The emperor’s holiness, for the East, is not the holiness of the theologian. It is the holiness of the ruler who placed his sovereignty at the service of the Church — with all the hesitations and faults he had, but with the fundamental orientation of his reign directed toward the peace of the Church and her conciliar gathering. The Church, in receiving him into her veneration, does not “whitewash” his biography; she places it under the Cross and judges its ultimate orientation.
The Council as Foreshadowing of an Imperial Pentecost
Eusebius, writing of Nicaea, explicitly compares the assembly to the apostolic Pentecost — all, from every nation, gathered with one mind, praising the same God. Here the consciousness of Orthodox conciliarity is born in visible form. The Church receives, for the first time, an instituted ecumenical expression.
And here one sees clearly what Constantine did not do: he did not legislate within the Church. He did not impose dogmas by imperial decree. He gathered the bishops, took part in the debates, supported the formula when support was needed — but the dogmatic definition was pronounced by the Fathers, not by the emperor. The distinction is fundamental for Orthodox ecclesiology: the emperor, in the Eastern view, is not the head of the Church but her servant. He makes possible the assembly in the Holy Spirit; he himself listens.

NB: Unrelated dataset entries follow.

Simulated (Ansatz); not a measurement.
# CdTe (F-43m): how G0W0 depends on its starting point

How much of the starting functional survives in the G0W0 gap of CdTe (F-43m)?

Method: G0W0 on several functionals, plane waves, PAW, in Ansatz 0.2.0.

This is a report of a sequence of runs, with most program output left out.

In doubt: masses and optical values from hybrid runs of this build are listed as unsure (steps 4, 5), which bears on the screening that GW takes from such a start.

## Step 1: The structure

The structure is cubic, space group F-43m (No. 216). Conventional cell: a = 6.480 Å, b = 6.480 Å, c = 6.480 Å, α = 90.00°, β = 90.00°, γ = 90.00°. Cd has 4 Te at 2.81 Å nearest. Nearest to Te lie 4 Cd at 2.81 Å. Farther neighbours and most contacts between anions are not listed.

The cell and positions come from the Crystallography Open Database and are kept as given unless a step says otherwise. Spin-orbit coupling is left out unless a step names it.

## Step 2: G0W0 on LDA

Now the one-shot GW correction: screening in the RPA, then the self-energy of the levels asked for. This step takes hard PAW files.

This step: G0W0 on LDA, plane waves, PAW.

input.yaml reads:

This is the apostolic labor. The Apostles, at the Council of Jerusalem (Acts 15), did the same: they gathered the Church, listened to the Spirit, formulated the decision — “It seemed good to the Holy Spirit and to us.” At Nicaea, the pattern repeats, and Constantine participates in the assembly not through hierarchical succession but through direct calling — placed beside the Fathers, not above them.
Saint Helen and the Historical Question of the Finding of the Cross
We turn now to Saint Helen. Here we enter a region in which popular accounts take up the tradition as if it were a uniform given, without setting it within its sources. And the setting within sources does not weaken it — on the contrary, it shows its depth.
What Eusebius Says
Eusebius of Caesarea is Helen’s contemporary. In Vita Constantini (Book III), he describes at length the empress-mother’s pilgrimage to the Holy Places, her devotion, her donations to churches, her almsgiving to the poor, the construction of the three great churches — at the Tomb of the Lord, at Bethlehem (over the cave of the Nativity), and on the Mount of Olives (at the place of the Ascension). These are pages of great spiritual beauty.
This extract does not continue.